My Favorite Automated Writing Tool


In case you haven’t noticed, automation is here to stay. I won’t lie, I’ve been using an automated tool to help improve my writing as well. Maybe this means that I’m not a Natty but personally ever since I accidentally found out about the existence of this tool, I’ve fallen in love with it. I’ve used it on every article I’ve written since and even my second book. So, all of the writing purists can start sharpening their pitchforks as I go over my unimpressive favorite automated tool.

But first; story time. I was posting an article of mine on my website. I was navigating the top of the screen when my finger slipped on my laptop’s mousepad (because I don’t care about buying expensive computer mods). I accidentally hit the capital A logo in my browser (I use Microsoft Edge because I have no specialized needs) when all of a sudden, I nearly fell out of my seat; the computer started reading the screen out loud. At the risk of sounding like a Boomer, I didn’t know that the browser could read the screen out loud. “That was pretty ableist of you, Dan. This is just a sign of your unending privilege of“ yeah, whatever, I’m the villain. How are those pitchforks coming along?

The browser read each word out loud as it also highlighted each word while it did so; I was completely enamored with it. While I understand that it is supposed to be an assistive feature for the blind users (yet braille keyboards aren’t common?), the read-aloud function of the browser has become my favorite proofreading tool. The cold and emotionless voice goes over each word out loud, and hence it has helped me catch numerous times when I wrote “they” instead of “the” or “from” instead of “form”. It has also helped me realize sentences that are too long or just sound a little off. I won’t lie, I also enjoy listening to an upbeat female AI voice read off some of my more heavily opinionated articles; the feeling of dystopic joy is hard to put into words.

However, using the browser read-aloud function is a bit too late in the writing process. I yearned for a similar tool that I could download to aid me further upstream in the process. Thus, I took to Google in search of such an advanced piece of software. To my amazement, I found the Microsoft Word has a similar feature. I rejoiced when I learned how to access this feature of Word. It looks like Travis Kelce’s girlfriend was right; what I was looking for was here the whole time! My only complaint (admittedly a first-world problem) is that the voice is a monotone robotic male instead of a pseudo-cheery robotic female. However, the quality control being closer to the manufacturing process is a definite upgrade.

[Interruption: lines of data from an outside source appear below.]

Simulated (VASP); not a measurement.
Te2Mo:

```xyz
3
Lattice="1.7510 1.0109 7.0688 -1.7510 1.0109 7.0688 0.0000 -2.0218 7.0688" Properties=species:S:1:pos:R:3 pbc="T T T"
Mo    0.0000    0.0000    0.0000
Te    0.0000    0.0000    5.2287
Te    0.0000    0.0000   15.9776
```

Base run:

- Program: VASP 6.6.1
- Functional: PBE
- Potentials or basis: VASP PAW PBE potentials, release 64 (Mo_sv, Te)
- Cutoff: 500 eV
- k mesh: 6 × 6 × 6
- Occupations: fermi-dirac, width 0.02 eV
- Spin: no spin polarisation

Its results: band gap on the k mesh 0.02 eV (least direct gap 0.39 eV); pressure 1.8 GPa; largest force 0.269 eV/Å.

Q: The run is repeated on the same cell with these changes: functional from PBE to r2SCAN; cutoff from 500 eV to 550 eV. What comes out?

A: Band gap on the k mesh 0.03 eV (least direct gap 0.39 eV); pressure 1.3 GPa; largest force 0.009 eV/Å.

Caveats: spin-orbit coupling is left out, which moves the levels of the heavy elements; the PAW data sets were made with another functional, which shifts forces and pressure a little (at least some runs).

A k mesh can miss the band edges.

“Wow Dan, you need a computer to read to you? Are you Floyd Mayweather?” A shade-thrower will ask. Firstly, I will not tolerate disrespecting Floyd “Money” Mayweather. Secondly, I can read just fine, it’s just the human brain is imperfect and is prone to missing small details. This is especially true when we are asking the same brain that caused the error to find said error, so a little assistance is needed. Married writers often have their spouse read their writing for this reason, ditto for writers working with an editor.

“Hi Dan, I’m a writing purist and I am done sharpening my pitchfork. Using any sort of assistive tool, no matter how minor means that you aren’t a real writer!” a pissed-off protestor will proclaim (yay alliteration!). While you’re half-right; I’m not a real writer but not for the petty reason of using the read-aloud function. Besides, once upon a time these purists were having this same argument over using the original models of spell-check on fucking Windows 2003; anyone today using a word processor and not using spell-check is either a fool or a liar. However, do not fear; 100% of the ideas still come from my noggin. Put another way; the automated tools only come out during quality control, but the development and manufacturing processes are still manual.

Essentially, I want to make the point that it is okay to use the technology available to you. “But Dan, some old-timer will say it was way harder back when I had to [insert task here]!!”. Don’t feel too bad, there’s a chance that old-timer ate lead paint chips and played football with leather helmets! History is littered with old-timers spouting that exact same line about how much easier the kids these days have it. Besides, what’s the alternative, stop innovating?

“Hi Dan, I’m a tech-savvy Millennial/Gen-Z writer and I am done sharpening my pitchfork. What goddamn rock did you just crawl out from under? How did you not know about these features?” is another rebuttal that I’m likely to get. I’m not perennially online and limbically-hijacked. Also, I wasn’t reading the spec sheets of each Windows upgrade when they launched like you probably were. I know your IQ exceeds your bodyweight kid, so step away from the sharpened pitchfork before you put someone’s eye out.

Tools are designed to make our lives easier, so use them!